Wood Energy for Southeast Alaska

pellets
Wood pellets
Creative Commons

With help from a workshop organized by the Conservancy, new partnerships for finding local alternative energy sources are taking shape. At the 2008 Southeast Wood Energy Workshop in Sitka, the Tongass Future Roundtable and the Conservancy took a fresh look at how rural communities can transition away from fossil fuels for heating homes and schools.

“The workshop was the first of its kind and it was a good opportunity to network,” says presenter Daniel J. Parrent, a forester with the Juneau Economic Development Council. At the workshop, Native leaders and school administrators, funders and engineers met to talk about the potential of wood energy for the first time.

The Conservancy’s Norman Cohen, who coordinates the Tongass Futures Roundtable , says Southeast Alaska already has examples of how wood energy can displace fossil fuel.

“Some large-scale wood energy projects have been underway for years and these are good examples of how communities can diversify their economy and reduce reliance on fossil fuels,” Norman says.

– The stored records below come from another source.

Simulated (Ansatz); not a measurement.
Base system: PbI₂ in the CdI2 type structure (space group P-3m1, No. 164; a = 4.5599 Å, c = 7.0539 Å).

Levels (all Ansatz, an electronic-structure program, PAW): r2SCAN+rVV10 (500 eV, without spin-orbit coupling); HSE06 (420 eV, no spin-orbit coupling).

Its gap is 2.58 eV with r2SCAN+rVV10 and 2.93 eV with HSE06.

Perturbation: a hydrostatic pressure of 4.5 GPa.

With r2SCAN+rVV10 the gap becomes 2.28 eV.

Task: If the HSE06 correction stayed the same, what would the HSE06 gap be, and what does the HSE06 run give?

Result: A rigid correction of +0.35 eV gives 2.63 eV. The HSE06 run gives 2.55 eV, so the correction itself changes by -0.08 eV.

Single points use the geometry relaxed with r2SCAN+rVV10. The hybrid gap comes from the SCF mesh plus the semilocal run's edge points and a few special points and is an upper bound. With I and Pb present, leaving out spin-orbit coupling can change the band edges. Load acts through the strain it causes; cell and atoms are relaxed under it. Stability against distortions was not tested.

The village of Craig, for one, heats its elementary school and swimming pool with wood. A facility in Petersburg burns wood briquettes. Other projects for Southeast Alaska are in the planning stages.

The search for alternative fuels coincides with an era of shifting management priorities on the Tongass National Forest. In places where second-growth temperate rainforest awaits restoration to improve Sitka black-tailed deer habitat, for instance, thinning young trees can produce a “biomass energy” source to heat homes and schools.